The bronze medal goes to Brad Bird's "Tomorrowland." It's not often you wonder what players at this level were thinking, but this script (credited to a Hydra of writers) is so all over the map - geographically, temporally and tonally - it practically screams "un-filmable." Throw in endless arguments between George Clooney and two teenage girls - one (Raffey Cassidy) creepy, the other (bland Brittany Robertson) clearly just glad to be here - and you have two hours of true torture.
Clooney plays Frank Walker, a disgruntled inventor whom we first meet as a precocious whiz kid who brings his "jet pack" to the '64 World's Fair despite its inability to, you know, fly. He's rebuffed by the humorless David Nix (Hugh Laurie), and now lives in technologically fortified solitude. Enter Casey, who's "smart" the way a lot of girls in the movies are smart these days - she watches men tinker futilely with mechanical gizmos before fixing them with the flip of a switch. Forced to spend the night in jail after trespassing on a NASA facility (or am I conflating this part with "Interstellar"?), she finds among her belongings a mysterious pin emblazoned with the letter "T."

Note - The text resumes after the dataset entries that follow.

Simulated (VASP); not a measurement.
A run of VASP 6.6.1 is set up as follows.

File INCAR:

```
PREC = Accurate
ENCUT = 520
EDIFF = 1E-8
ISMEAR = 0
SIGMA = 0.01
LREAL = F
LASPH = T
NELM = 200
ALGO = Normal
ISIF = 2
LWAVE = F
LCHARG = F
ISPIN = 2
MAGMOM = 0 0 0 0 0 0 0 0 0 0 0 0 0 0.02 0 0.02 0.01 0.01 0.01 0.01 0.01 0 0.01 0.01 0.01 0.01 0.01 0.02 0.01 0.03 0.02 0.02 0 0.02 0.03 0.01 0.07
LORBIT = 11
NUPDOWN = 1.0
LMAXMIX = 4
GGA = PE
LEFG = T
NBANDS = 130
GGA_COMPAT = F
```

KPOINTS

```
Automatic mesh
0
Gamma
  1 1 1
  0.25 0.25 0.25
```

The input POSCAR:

Whenever she touches it, she's instantly transported to Tomorrowland - not the obsoletely futuristic section of Disneyland (nobody in the movie's ever heard of that), but the place itself, imagined surprisingly sketchily, with little shape or substance. The pin was bestowed on Casey by Agatha, the creepy girl who's actually a robot, who needs Casey to help save Tomorrowland, except that the world may already have ended (as we see, near the end, in brief video clips reminiscent of John Woo's sci-fi bomb "Paycheck"), or maybe it didn't, or maybe (as Laurie suggests in a speech out of left field) all we have to do is recycle, or pay attention to global warming, or God knows what.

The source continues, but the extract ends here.